This is the true story of a Citrix administrator's worst day on the job. It's about how the loss of five Citrix servers in his environment brought the remaining twelve down, why the default load evaluator is to blame, and how you can prevent it from happening in your environment.
...So I get a call from a client asking me to perform a “root cause analysis” as to why their “entire farm” went down all at once. The words “root cause” coming from this client is pretty strange seeing how most days any problems they have are solved by a simple reboot of the offending server (but I digress). Anyway, I schedule the next day to come onsite and get a concall going to get some initial information.
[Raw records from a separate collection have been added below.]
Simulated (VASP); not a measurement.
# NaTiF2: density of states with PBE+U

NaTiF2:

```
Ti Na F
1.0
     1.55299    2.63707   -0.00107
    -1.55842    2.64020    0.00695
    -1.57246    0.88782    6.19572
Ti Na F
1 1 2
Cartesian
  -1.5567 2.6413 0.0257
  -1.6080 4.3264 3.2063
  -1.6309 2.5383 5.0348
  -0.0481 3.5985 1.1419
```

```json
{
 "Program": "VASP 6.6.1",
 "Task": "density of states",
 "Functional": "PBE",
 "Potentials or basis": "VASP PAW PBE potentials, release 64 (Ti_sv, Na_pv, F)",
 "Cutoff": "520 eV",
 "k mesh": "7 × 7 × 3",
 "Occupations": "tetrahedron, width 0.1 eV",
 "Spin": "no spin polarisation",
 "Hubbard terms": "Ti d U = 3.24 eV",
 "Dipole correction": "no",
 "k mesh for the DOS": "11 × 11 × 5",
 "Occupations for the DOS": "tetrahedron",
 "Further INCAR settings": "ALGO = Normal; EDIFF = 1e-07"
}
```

It seems that the day before the entire farm became “unavailable” in the course of about 30 minutes. The event that seemed to start it was the failure of a single switch. Of course the obvious questions was, “Is your entire farm on that switch?” No, the farm was actually split across four major switches with a switch in each rack that uplinks to these four. The total number of servers in the farm was 18, with 17 hosting apps and a dedicated data collector. The 18 servers were split between 5 different racks because the environment had grown over time and it made sense to keep them separate in case of power loss to a rack or a SWITCH FAILURE in a rack.
After showing up on site, looking at the environment, reviewing the performance data on the servers just prior to “The Crash,” and asking a few simple questions, we quickly figured out what had happened. One simple failure and a couple of default settings had brought the entire farm to its knees.
Here's how it went down:
- Switch in rack two fails. This disconnects the users that were attached to Servers 1 through 5. Average user load: 52 users per server.
- These 250 odd users then attempt to reconnect to their application via the NFuse page.
- The remaining 12 servers in the farm are running at about 51 or 52 users per server.
- The Data collector looks at load and begins to distribute users to the server with the lowest load. Server 9 has only 45 users and begins to see a little of the black hole effect referenced in this article.
- Server 9’s performance suddenly goes in the toilet. The other remaining servers follow shortly.
- Within 10 minutes these 12 servers now have an extra 20-25 users per server trying to connect to them.
- 15 minutes into this a number of servers are no longer sending performance data or are sending data with “gaps” in it where the server seems to pause.
- Users continue to disconnect and reconnect in an attempt to get to a “better server” which only worsens the problem due to the increase in logon and logoff processes.
- 30 minutes into this process the Citrix admin begins to disable logons to the server but finds a number of them unresponsive.
- Well, let's just say its not a pretty afternoon.
So what happened? Some might say he didn’t have enough servers? But unless you go into DR mode who has an extra 25-30% capacity lying around? No, they had tested these servers and found that they could go up to 60 maybe 62 users before performance went in the toilet. But 70-75 users per server was just to much.
To understand what happened you need to look at the Citrix default load evaluator that gets used when you begin to use load balancing with default configurations. This load evaluator looks at one metric only: user count on the server. To make matters worse its default maximum is 100 users regardless of the hardware you have or the applications you are running. This basically means that the ZDC thinks the server can still handle new load until you reach 100 total users. So when this environment lost 5 servers at once the other 12 were asked to accept a load that they could not handle.
The cure to this problem is to setup an evaluator based on your maximum user load and possibly a couple of other metrics. If they had setup an evaluator with a max load of 60 or 62 (their theoretical maximum), the other 12 servers would have stopped accepting connections once they reached that point. Sure 100 or 120 users would have not been able to connect till the servers were brought back up, but it’s better than the almost 900 users that were affected that day for several hours.
Personally I would recommend that you set the user load on your new evaluator right at the point where performance starts to degrade. Sometimes an extra session or two can sneak in beyond the load evaluator settings. In addition I would recommend throwing in some other metrics like memory in use and processor utilization. These are nice generic metrics that almost any environment can use. If you happen to know your bottleneck on your servers use that metric in your evaluator too. The trick is to keep the remaining productive servers/users online even if you have a massive failure somewhere else.
These guys had run on the default evaluator for almost two years without a problem. Sure they would loose a server once in a while or roll one or two out for maintenance, but they never had lost five at once. Of course this situation also could have been avoided if their servers had been patched into more than the single switch in the rack, but then you could always have a power loss in the rack, or my personal favorite, the time a pipe above a server room broke and poured water directly onto two racks. Just because you make the NICs and power supplies and everything else redundant doesn’t mean things can't happen.